1 reason I can think of for Docomo's 3G success was that even with their old 2G and 2.5G network. They already have an open system where they made it very easy for developers to build apps for their system. So, with the rollout of the 3G network, the consumers are willing to pay more since that they know that there is already a huge market of apps from Docomo. After all, if there is no app, why bother paying for 3G? For the other 3G networks outside of Japan, I think that this is the reason that they are not taking off right now.

Romi Parmar

Gibson Tang: Spot on - that's why when Tomi writes about the business case for 3G it's all about the services!

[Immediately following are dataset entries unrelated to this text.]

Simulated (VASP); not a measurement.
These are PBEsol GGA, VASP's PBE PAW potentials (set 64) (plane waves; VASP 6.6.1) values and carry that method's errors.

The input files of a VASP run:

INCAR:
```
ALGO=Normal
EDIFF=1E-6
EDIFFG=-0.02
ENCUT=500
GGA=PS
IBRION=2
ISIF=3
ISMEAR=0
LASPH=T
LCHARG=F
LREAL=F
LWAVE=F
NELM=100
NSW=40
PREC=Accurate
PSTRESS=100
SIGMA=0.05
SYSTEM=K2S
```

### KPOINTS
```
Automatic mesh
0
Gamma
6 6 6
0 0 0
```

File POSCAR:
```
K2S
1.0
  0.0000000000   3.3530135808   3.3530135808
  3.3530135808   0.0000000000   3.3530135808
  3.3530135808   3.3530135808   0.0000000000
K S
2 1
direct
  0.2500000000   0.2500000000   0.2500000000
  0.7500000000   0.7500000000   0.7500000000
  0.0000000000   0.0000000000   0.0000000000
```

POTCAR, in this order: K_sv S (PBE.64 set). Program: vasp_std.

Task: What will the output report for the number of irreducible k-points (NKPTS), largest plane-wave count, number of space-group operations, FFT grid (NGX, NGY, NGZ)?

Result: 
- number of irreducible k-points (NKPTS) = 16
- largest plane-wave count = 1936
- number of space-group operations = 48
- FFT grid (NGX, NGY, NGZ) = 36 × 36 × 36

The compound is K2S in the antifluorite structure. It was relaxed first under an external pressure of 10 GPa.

Thankfully the iPhone App store has woken the world up to the potential and 3G Services are coming...

Gibson Tang

Thanks for the compliment, Romi. Microsoft had this mantra years ago and Apple followed suit with the App Store and went 1 level up by making it easier for consumers to find and download apps without much hassle. But now that the App Store is booming and Apple's famous lack of transparency with regards to iPhone app approvals is actually making me switching over from iPhone development to Android development. At least with the Android Market, I do not need to wait 1 month for my app(which was how long Apple took to review my game) to appear in the store.

Tomi Ahonen

Hi Gibson and Romi

Good points both of you, but I think Gibson you are misunderstanding me, and very severely.

I am 100% CERTAIN that the NTT DoCoMo model is succeeding in OTHER 3G markets, not like you say "why bother to pay for 3G, for the other 3G networks outside of Japan.. this is the reason they are not taking off right now."

You are totally wrong, Gibson. Please do observe the statistics from all countries that were among the first to launch 3G commercially and competitively. South Korea is at over 80% national migration to true full 3G and have been at 100% migration to 3G if using the lesser definition as used by the Americans (the so-called Qualcomm definition of 3G). Singapore, Taiwan are at over 50% migration; Italy, Austria and the UK are well past 40% migration to 3G. The pattern is solid and matches almost quarter-for-quarter the 3G pattern from Japan.

The services, apps and data migration rate is dependent on two major factors - pricing of bulk data rates and domestic adoption of SMS. In high SMS markets the proportion of premium data usage lags that of Japan and South Korea but the total migration to data services is roughly on par. The big accelerator in every market was the pricing plan of unlimited (or actually bundle pricing with high caps to monthly volume).

Now, I am not disputing the observation that data apps are a great booster to 3G - but it is not the killer app. The killer app to 3G is as we now know and can see from all advanced 3G markets - social networking services on mobile.

I do agree with you that services and apps in general, and the specific developer-friendly pricing pioneered by NTT DoCoMo with i-Mode and copied by their Japanese rivals KDDI and Softbank (ex Vodafone KK ex J-Phone) and copied by South koreans, Taiwanese etc - is a big key to getting lots of apps and services, and that in turn gives a boost to users finding utility in mobile in 3G. But it is not the necessary bit. The killer app is social networking services on mobile, as we've now heard top managements say from T-Mobile to Vodafone to Nokia.

So please don't misunderstand me. I don't mean NTT DoComo's 3G success is an isolated example in a sea of failure of 3G; it is to me clearly - I feel all evidence points to it from all 3G markets - a trend-setter that other 3G markets follow in lock-step. South Korea will be at Japanese levels later this year. Taiwan and Singapore in about 18 months. Italy and Austria will be the first Euroepan countries who will hit these levels in about 2.5 years, absolutely the evidence is there...

Thanks for writing

Tomi Ahonen :-)

hediyelik eşya

Thank You..

Web development lucknow

Thanks.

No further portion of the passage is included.